I am not Russian, and have nothing to do with Russia or Ukraine or whatever (I am Brazillian, of Iberian descent).
Still, Crimea was not a "invasion" or "conquest".
Long story short:
Russia invaded Crimea in 1700s, taking it from Tartars.
When a Ukranian became leader of URSS, he "gave" Crimea to Ukraine, it was only nominal, nothing changed in Crimea itself, the place still was basically a navy base for Russia.
When URSS broke up, because of previous decision, it was decided Crimea was Ukranian, except most of population there is Russian (including a huge amount of Russian military), and their only warmwater seaport deep enough for the good warships Russia had, was still there, to make this work, Russia "rented" the place from Ukraine.
When Ukraine most recent revolution happened, do you think all the Russian military personel families that live there since 1700s would want to leave?
Now... if you want to claim what is happening in Donbass is a invasion, then that is more plausible.
There's a reason no country gives much of a second thought to international law. In the end it's purely about the optics and the optics are written by each superpower for whoever cares to listen to them. Case in point:
- Wage an asymmetric proxy war, invade a sovereign country, and annex one of their territories - Not OK.
- Find even a demonstrably false reason to wage declared war, invade a sovereign country, kill and torture combatants and civilians alike during the war and subsequent occupation - OK.
International law is a guideline and every country will interpret their own acts as righteous heroism and other countries' acts as barbaric violations of the law.

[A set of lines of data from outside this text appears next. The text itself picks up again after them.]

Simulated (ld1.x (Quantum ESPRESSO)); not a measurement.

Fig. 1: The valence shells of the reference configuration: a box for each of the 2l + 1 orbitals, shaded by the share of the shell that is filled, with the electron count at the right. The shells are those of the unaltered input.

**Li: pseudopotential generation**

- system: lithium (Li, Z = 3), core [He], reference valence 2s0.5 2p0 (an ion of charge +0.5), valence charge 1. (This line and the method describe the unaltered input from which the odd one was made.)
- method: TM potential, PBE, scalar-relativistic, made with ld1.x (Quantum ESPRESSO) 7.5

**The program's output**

https://pics.me.me/their-barbarous-wastes-our-blessed-homela...
It's the sort of organizing the US used to be good at, and is presently failing at miserably (for obvious reasons). Germany, France and Britain are also falling down on the job as well (because they're economically scared), so there's plenty of blame to go around.
They can veto anything.
Context: https://en.wikipedia.org/wiki/List_of_vetoed_United_Nations_...
It’s the kind of stuff that wouldn’t pass the smell test with security engineers here.
But what are you going to do about it? Start shooting in China's general direction?
People are constantly claiming to be attacked by nation states to hide their incompetence (nobody ever gets blamed that they failed to deter "China")
Nations need to have more preparation, funding, and simulations, for potential large future cyberattacks before one causes significant destruction.
We need a unified world approach.
I always hear cyber-attack's from Russia, North Korea or China, but never from Israel or the US, are they just so bad in covering up or is maybe something else behind it?
Most everything else seems more about finding a scapegoat to blame.
Now, think which country wants to attack Australia and teach it lesson for various noises it has been making against it.
Now look at the past history of the said country.
There is your evidence.
The Chinese aircraft carrier strike force threatened Taiwan : https://www.thesun.co.uk/news/11394307/china-warships-taiwan... .
The General Secretary of Central Committee of the Communist Party of China is up to something.
As a superpower capable of standing off with China, the US should be stepping in and offering very public political and economic support to Australia. It's the only approach that will work when dealing with China's new era of extreme belligerence. If the US were currently being led by a wiser politician, they would be rallying allies old and new (such as India) at China's expense.
[1] https://www.theguardian.com/australia-news/2020/may/21/austr...
[2] https://www.cnn.com/2020/06/13/china/australian-drug-smuggli...
Its only because Australia kowtows with fluidity every time the US snaps its fingers that its in this mess right now. Australians need to stop being the lapdogs to the American empire, and start thinking about their own future. Australias future isn't white American: it is multi-cultural and mostly Asian.
The usual understanding is that such loyalty is a two-way street. Not that the current US government cares about such pesky details but that's where it stands.
Australia is a liberal democracy, and turning away from that to the arms of communist, authoritarian China is simply a non-starter. Like America, Australia will be multi-ethnic, but it’s still a liberal democracy. America is a multi-ethnic liberal democracy too, and supports Australia against Chinese communism. The fact that the US will be less white in the future has no bearing on anything here. Do you think it’s only whites people in America who want to stand up against China? If it is, what does that say about the future of the world if nobody but white people care about liberal values? You’re kind of confirming the fears of white supremacists here.
The US and Australia are allied. They're in Five Eyes together, for example.
That's an interesting claim to test, actually. Could you provide links to one or more discussions on this site where the overwhelming consensus was that Huawei 5G would not be a national security threat to the US?
https://news.ycombinator.com/item?id=21757097
https://news.ycombinator.com/item?id=19954673
https://news.ycombinator.com/item?id=23191055
Likely the scale of the attack happening is something that may have surprised the victim nation that they are calling out the attacks in the hope that it would at least calm down the intruder or even have the government intervene.
On a side note, reading the article in a mobile device was a big PITA. Lots of ads and unnecessary information included. And they had the temerity to tell me that I am using n/3 free articles. I think I would pass from subscribing if on the limited free version and the reading experience was just worst.